$24B NETCENTS 2 awards expected in 2012
The long-delayed NETCENTS-2 contract vehicle is set to be awarded this year, says the Air Force's acquisition chief.
One of the Air Force’s chief goals in 2012 will be to award the $24 billion Network-Centric Solutions-2 (NETCENTS-2) contract in the second and third quarters of 2012, David Van Buren, the Air Force service acquisition executive, said Jan. 20.
“This year is the year,” Van Buren said at AFCEA Northern Virginia held in McLean, Va.. “Robust competition is what’s caused the delay. So many people that bid on these programs and expressed interest that it was a huge task to go through the source selection. We fully intend to award these contracts in the second and third quarters of this calendar year.”
NETCENTS-2 is the follow-on to the Air Force’s original Network Centric Solutions program, a broad, five-year, $9 billion procurement program for a range of network-centric supplies and services, including hardware and software for networking and various engineering, software development, system integration, security and telephone services.
The program has been dogged by delays, going back at least as far as September 2009, when NETCENTS was set to expire and was subsequently extended by a year.
But Van Buren said progress is being made. Initial NETCENTS-2 awards for strategic advisory and assistance services in the areas of enterprise integration and service management were made in November 2010, he said.
Close to half of NETCENTS-2’s value -- $11 billion – is available to small business. Contracts that aren’t small business set-asides require a minimum of 23 percent small business subcontracting, Van Buren said. There also are two small business companion contracts, in network operations and application services, he said.

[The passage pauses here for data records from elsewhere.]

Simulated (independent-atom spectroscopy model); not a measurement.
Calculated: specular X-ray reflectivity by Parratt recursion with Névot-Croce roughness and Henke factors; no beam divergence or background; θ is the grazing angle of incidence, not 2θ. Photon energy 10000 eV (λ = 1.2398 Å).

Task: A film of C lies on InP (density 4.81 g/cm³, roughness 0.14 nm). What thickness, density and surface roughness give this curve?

According to Van Buren, the use of small business is a key part of the partnership between government and industry – and also critical to innovation and broader Air Force transformation in 2012.
“We’ve got to work together on this. We’ve got to make that industrial base robust and cost-effective. We’ve got to use metrics and keep getting better and better,” he said. “In real estate, you look at location, location, location. I can tell you that what we’re looking for now is performance, performance, performance.”